Appendix: Derivation of Couple Weight and Relationship to Household Weight Available in DHS

Here we derive a couple weight for the general sampling design of DHS of two-stage sampling within each strata—that is, sampling of clusters within strata and then households within a selected cluster. Algebra to derive the couple weight from the normalized household weight provided with the DHS surveys is also given. Women’s, men’s, and couple weights differ from the household weight and each other only because of different response rates of these groups.

Notation

i = strata identifier

j = cluster identifier

h = household identifier

l = identifier of person or couple in the household

n^h = total number of completed households in the sample

n^w = total number of completed women in the sample

n^m = total number of completed men in the sample

n^c = total number of completed couples in the sample

I = number of strata

J_i = number of clusters in strata i that are selected

H_ij = number of households selected in cluster j in strata i

z = identifier for woman (z = w), man (z = m), or couple (z = c)

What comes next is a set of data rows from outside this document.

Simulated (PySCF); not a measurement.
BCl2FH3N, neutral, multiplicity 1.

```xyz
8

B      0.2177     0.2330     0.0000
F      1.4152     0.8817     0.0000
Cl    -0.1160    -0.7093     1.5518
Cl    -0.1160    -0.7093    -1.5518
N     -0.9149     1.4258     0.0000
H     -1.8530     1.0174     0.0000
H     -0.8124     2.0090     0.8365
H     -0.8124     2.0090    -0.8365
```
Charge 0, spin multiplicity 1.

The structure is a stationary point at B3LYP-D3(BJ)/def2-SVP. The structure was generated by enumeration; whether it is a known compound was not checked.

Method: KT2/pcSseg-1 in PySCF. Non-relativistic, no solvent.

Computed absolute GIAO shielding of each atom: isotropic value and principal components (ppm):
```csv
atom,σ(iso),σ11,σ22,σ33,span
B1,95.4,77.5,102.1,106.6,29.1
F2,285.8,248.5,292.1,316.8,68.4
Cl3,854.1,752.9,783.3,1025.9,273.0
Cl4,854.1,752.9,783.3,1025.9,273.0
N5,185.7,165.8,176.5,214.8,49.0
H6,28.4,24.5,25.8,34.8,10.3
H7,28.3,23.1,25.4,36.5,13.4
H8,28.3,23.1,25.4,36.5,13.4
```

L_ijh = Number of eligible z in household ijh

We assume clusters and households are selected from all strata:

$$ {p}_{ij}^1=\Pr \left\{j\mathrm{th}\ \mathrm{cluster}\ \mathrm{in}\ \mathrm{stratum}\ i\ \mathrm{is}\ \mathrm{selected}\right\} $$

\( {p}_{ijh}^2=\Pr \left\{\mathrm{household}\ h\ \mathrm{in}\ \mathrm{cluster}\ j\ \mathrm{in}\ \mathrm{stratum}\ i\ \mathrm{is}\ \mathrm{selected}\ \right|\mathrm{cluster}\ j\ \mathrm{is}\ \mathrm{selected} \)}

$$ {p}_{ijh}^3=\Pr \left(\begin{array}{c}\mathrm{household}\ h\ \mathrm{in}\ \mathrm{cluster}\ j\ \mathrm{in}\ \mathrm{strata}\ i\ \mathrm{is}\ \mathrm{selected}\ \mathrm{for}\ \mathrm{male}\ \mathrm{interview}\mid \mathrm{household}\ \\ {}h\ \mathrm{in}\ \mathrm{cluster}\ j\ \mathrm{in}\ \mathrm{stratum}\ i\ \mathrm{is}\ \mathrm{selected}\end{array}\right). $$

However, by design in DHS, \( {p}_{ijh}^3 \) = p³, a fixed constant, given that the sampling design calls for a fixed proportion of households to be sampled for the male interview in addition to the household and female interviews.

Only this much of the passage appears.